After burying their father, Joseph’s brothers feared for their safety in Egypt. It seems they believed Joseph had been kind to them only for Jacob’s sake. With the patriarch gone, they evidently thought Joseph might do unto them as they did to him (v. 15).

Clearly, Joseph’s brothers still suffered from guilt and fear. We do not know if they ever asked Joseph to forgive them (though they earlier displayed their changed hearts, chap. 44), but it seems unlikely as their guilt and distrust persisted, making them afraid of their brother. Why else would they fear Joseph even after he voiced his pardon and provided for their needs in the land of the Nile (45:1–47:12)? Guilt makes us ashamed to face God and the people we have offended until we confess our sin (Gen. 3:1–10; Acts 16:25–34). Matthew Henry comments: “A guilty conscience exposes men to continual fright. Those who would be fearless must keep themselves guiltless.”

Men often lie when they are afraid, and Joseph’s brothers may have bended the truth when they claimed that Jacob told Joseph to pardon them (Gen. 50:16). This was entirely unnecessary, their brother was not a vindictive man. However, their confession of guilt was genuine even if they lied. The brothers did not pretend that their deeds were not wicked; they confessed their sin against Joseph using three of the four chief Hebrew terms for iniquity, which are translated “transgression,” “sin,” and “evil” in the English Standard Version
(v. 17). They also profess to serve the God of their father, implicitly begging Joseph to imitate God’s forgiving nature (Ps. 130:4).

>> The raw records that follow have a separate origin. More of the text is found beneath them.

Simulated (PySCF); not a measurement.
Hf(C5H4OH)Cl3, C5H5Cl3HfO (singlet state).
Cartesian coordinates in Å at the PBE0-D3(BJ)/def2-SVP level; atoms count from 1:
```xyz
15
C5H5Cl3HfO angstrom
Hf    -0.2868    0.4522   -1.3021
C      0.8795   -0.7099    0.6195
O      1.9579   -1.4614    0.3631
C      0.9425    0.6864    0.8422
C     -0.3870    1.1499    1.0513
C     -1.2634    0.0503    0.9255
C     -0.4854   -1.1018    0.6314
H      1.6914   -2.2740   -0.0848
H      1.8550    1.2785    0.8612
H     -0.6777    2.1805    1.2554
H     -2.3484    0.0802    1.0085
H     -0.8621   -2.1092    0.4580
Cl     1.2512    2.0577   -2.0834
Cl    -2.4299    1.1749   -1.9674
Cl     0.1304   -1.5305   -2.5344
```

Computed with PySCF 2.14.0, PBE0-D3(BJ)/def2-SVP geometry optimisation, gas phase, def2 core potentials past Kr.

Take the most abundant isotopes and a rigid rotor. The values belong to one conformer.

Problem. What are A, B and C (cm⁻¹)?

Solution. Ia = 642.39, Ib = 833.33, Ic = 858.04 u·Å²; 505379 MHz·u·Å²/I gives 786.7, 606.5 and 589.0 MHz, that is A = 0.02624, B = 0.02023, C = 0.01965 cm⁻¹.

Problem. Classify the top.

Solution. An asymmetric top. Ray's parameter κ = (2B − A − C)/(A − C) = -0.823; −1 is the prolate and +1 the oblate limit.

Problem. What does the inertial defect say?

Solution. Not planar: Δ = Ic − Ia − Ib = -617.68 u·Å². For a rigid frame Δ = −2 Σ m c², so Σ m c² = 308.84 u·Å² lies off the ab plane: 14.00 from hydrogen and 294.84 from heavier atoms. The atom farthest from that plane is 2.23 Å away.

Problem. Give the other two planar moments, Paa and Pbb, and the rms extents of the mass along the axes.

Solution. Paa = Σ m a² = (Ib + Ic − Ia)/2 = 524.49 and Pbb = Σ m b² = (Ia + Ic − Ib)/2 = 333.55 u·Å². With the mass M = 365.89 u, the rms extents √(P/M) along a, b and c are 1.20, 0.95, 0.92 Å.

Joseph wept, probably because his brothers had not yet received his love, and he began assuring them again of his pardon, displaying mature faith when he asked, “Am I in the place of God?” (Gen. 50:18–19). What he really meant was this: “Brothers, I am not God, and it is not my place to take vengeance. I forgive you.” God’s people trust Him, not themselves, to repay transgressors (Prov 20:22).

Coram Deo

Joseph never sought revenge on his brothers, but do we do the same when we are sinned against? Yet we are to forgive as well, even if we find it difficult. John Calvin writes that “if we have an arduous conflict with the impetuosity of an angry temper, or the obstinacy of a disposition to hatred, we must pray to the Lord for a spirit of meekness, the force of which manifests itself not less effectually, at this day, in the members of Christ, than formerly in Joseph.”